Thursday, November 21, 2013

Forget the sugarplums, visions of pizza and 20 mile runs danced in my head

I feel like I am on the world's hugest plateau. For months now, I have been losing and gaining the same pound, always staying between 168-169 lbs. So on the bright side, I'm apparently pretty skilled at maintaining a weight. If that weight were 30 or 40 lbs less, that would be fantastic! It's just driving me crazy. It's so important to me to finish what I started here, mainly because I have never done that before.

When I stepped on the scale yesterday, I expected big things. It had been as close to a perfect week as I have had in a while. I was right at 1200 calories every day. I worked out multiple times a day, never running or walking anything less than 6 miles. I even got all my water in! I was proud of myself. Then I got on the scale and saw a loss of 0.2 pounds. Not even a freaking quarter of a pound. And yes, I know, a loss is a loss, but I would like to see someone who had worked as hard as I did not be upset about  a loss like that. And if I'm being honest, I let what that scale said ruin how I felt about last week. Because even though I know in my brain that the scale doesn't always cooperate no matter how hard you worked, I felt like a failure.

I have such mixed feelings about this plateau. I try so hard to be grateful for where I am at, and most of the time, I really am. I know that the 328 lb me would have been thrilled to be at this weight. But I also know that the heavier me, the one that could lose 40 lbs in 5 weeks, would have wondered how I could look at losing only 40 lbs as such a challenge. It seems small compared to all I have lost. It's crazy how losing these last 40 lbs can seem so close to the final weight loss goal for me, and yet simultaneously seem farther away then the 200 lbs I had to lose when I first started.

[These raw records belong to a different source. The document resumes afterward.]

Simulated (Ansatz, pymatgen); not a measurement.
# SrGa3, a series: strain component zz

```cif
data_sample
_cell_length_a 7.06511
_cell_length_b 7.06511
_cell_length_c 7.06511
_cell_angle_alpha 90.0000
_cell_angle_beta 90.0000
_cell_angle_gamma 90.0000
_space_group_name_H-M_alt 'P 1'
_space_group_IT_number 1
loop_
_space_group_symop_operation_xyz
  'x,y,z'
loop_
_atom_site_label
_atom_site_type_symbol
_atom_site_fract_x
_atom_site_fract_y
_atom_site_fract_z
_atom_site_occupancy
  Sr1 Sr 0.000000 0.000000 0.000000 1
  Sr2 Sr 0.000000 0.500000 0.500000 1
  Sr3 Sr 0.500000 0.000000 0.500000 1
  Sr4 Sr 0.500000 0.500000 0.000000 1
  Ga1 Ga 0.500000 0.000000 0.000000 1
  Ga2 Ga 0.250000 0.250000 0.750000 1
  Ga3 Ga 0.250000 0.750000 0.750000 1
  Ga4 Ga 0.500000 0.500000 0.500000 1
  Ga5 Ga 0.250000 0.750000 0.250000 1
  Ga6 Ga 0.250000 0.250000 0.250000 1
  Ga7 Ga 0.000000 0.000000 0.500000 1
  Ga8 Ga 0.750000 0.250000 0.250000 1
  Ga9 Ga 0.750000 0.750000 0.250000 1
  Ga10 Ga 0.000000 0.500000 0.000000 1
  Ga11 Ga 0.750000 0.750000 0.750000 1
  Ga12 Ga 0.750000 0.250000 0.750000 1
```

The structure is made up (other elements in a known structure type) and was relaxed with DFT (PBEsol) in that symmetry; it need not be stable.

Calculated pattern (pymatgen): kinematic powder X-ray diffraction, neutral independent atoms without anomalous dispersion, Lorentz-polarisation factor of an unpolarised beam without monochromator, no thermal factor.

There was just a lot of emotions and thoughts going on with me yesterday, a lot of all or nothing feelings that I had to deal with. On the one side, we had crazy, manic Kristen who immediately started thinking things like, "I need to run 15 miles every day! I need to eat 500 calories a day! More, better, faster!" And then we have lazy Kristen who was also thinking about more, but in terms of "More pizza, more ice cream! Less exercise! I mean, what's the point of being disciplined if it doesn't change the amount of weight I lose?" The old me would have been horrified to be having these thoughts and positive that just having thoughts like these, even if not acted on, meant that I was about to fail. That is not the truth. Everybody has crazy thoughts sometimes. I mean sometimes I think about how I want to go live on a desert island somewhere or maybe how I want to go jump in a giant swimming pool of pudding. That doesn't mean I'm actually going to do that. Although if I had the opportunity for the pudding thing, I would definitely take it. It's okay to have those thoughts, and I think is important to acknowledge them and not just try to pretend they're not there.

I am proud of how I reacted last night. With images of crazy runs and pizza warring in my head, I chose to have a normal dinner. I chose to talk on the phone with a friend. I chose to watch a funny movie to cheer myself up. I chose to go to bed early and get a good night's sleep so I would be rested for my morning run. I chose not to run a crazy far distance late at night just because I was feeling insecure about my weight loss. I chose not to starve myself to lose weight. I chose not to binge eat out of despair. And when I get the crazy talk out of my head, I recognize that those behaviors really are more important than the number I see on the scale. Those are all the reasons that I will succeed.

I told you that one of the thoughts running through my head last night was, "What's the point?" I decided that I needed to answer myself. Because there really is so much more to "the point" of living a healthy lifestyle than just losing weight. So here they are:

1) To feel younger than my physical age, instead of feeling 40 years older

2) To be able to physically accomplish things I never thought possible, instead of barely being able to climb a flight of stairs

3) To be able to start looking at food as fuel, instead of an emotional crutch

4) To be able to look in the mirror and start to feel some pride, instead of feeling like crying

5) To be able to run early so I can see the sunrise and really feel alive, instead of sleeping half the day away

6) To be able to feel like I can inspire others, instead of feeling like everyone looks down on me

7) To be able to be truly proud and happy with the person I have become, instead of hoping everyday that I could somehow be different

Quite a point, don't you agree?


  1. Have you tried cutting out breads, pasta, and rice?

    1. I've tried that before, and it made me think about bread all the time! I eventually just went crazy eating it then. I'm really trying to only do things I can the rest of my life because I have had problems being extreme before. I know cutting carbs is effective though, so I think I'm going to go back to carb-cycling. I can handle doing alternate low-carb days.

  2. Have you considered Crossfit?? I know it seems crazy, but I've had friends that have had great luck. You seem to be physically conditioned now to be able to handle it. PLUS they seem to be an encouraging kind of family. It's a lil pricey but maybe worth it?